A few days ago, I set some goals for myself. Easy, reachable goals. Things that are doable. No seconds, no finishing the kids plates, and no snacking after supper. The first two have been no problem. The last one, I struggle with every day. The thing is I wind up getting something pretty much every night. Now my mind set is usually take no prisoners. Set the goal, do exactly that. And if I am fudging on it, I get down on myself (see my I want to be fast and PERFECT post from before.) So the last 3 days I have been snacking after supper. And as always, I get down on myself. And that invariably leads to the one thing I don't need. More snacking. I seriously have this logic loop. I already messed up, may as well do it big. I seriously think that. I consider myself mildly intelligent, so how do I fall for that self-sabotaging thinking?
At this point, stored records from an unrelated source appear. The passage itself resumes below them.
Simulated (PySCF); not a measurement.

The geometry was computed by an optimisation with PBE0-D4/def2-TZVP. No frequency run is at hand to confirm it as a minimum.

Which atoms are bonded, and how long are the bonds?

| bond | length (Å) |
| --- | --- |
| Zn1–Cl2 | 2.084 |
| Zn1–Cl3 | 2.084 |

So instead of rigidity proper, I decided to find some solution, some something that will keep me from de-railing if I snack after supper. I will make it a regimented event. I will do two things to insure that the snack is not a de-railing situation. First, I am going to fill this house with low calorie high nutrition snacks. Fruit, vegetables, yogurt, etc. Second, I am setting a schedule. If I am home, and I am craving a snack, then I will have a snack at 8 o'clock. The snack must be something that I can confidently say is not junk food. and it must be less than 200 calories.
Bridges are built with some wobble in them because otherwise they would fall from the stress if they were solid. I am building my bridge back to a healthy weight. I will need to remember to be flexible to be safe.